After his failure to understand the concept of atheism a few weeks ago (it's his profession to understand theological ideas, yet he fails), when he ascribed it to childhood trauma :eyes: , now he brand those who get good grades as 'cheats'.
We should be hearing from our best kids—not just from our smartest or craftiest or most sycophantic kids.
And he thinks a contest to find the 'best' student by his criteria won't be affected by sycophancy or craftiness? He's even dumber than I thought.
once asked a graduating class of M.B.A.s if they thought that cheating in business, though morally wrong, would make them more money, and virtually all of them said yes. Morality cannot always triumph over such cynicism.
Well, they were right - if cheating didn't make more money, then people wouldn't try it, would they? That doesn't mean the MBAs
would cheat - just that they thought it would make them more money. Gellman just doesn't have a good enough grasp of logic to write a professional column.
Let's face it, it was the idea of perceived 'virtue' over intelligence that got some people to vote for Bush rather than Gore or Kerry. Look what a disaster that was.
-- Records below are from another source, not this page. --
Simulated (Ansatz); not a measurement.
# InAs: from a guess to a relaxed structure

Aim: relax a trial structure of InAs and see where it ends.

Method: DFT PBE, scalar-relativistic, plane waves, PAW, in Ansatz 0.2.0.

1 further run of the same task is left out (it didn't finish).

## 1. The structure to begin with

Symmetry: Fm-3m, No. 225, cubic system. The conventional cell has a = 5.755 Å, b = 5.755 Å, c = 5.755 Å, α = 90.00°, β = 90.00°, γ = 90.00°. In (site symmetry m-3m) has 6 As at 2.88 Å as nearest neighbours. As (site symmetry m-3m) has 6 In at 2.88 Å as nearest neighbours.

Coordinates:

I do not mean to demean in any way the diligence and sacrifice of those students who actually take their studies seriously ... Getting the highest grades is just an entry-level drug to getting the highest salary and then to cooking the books to keep the stock price high, as at Enron, and then to jail. By transforming education into a grab for quantifiable returns, we produce a culture of grubby cheaters, plagiarizers and criminals who get the only barely twisted message that the bottom line is all that matters.
For fuck's sake, if that's not demeaning the students who take their studies seriously, then what is? Gellman is a hypocrite of the highest order.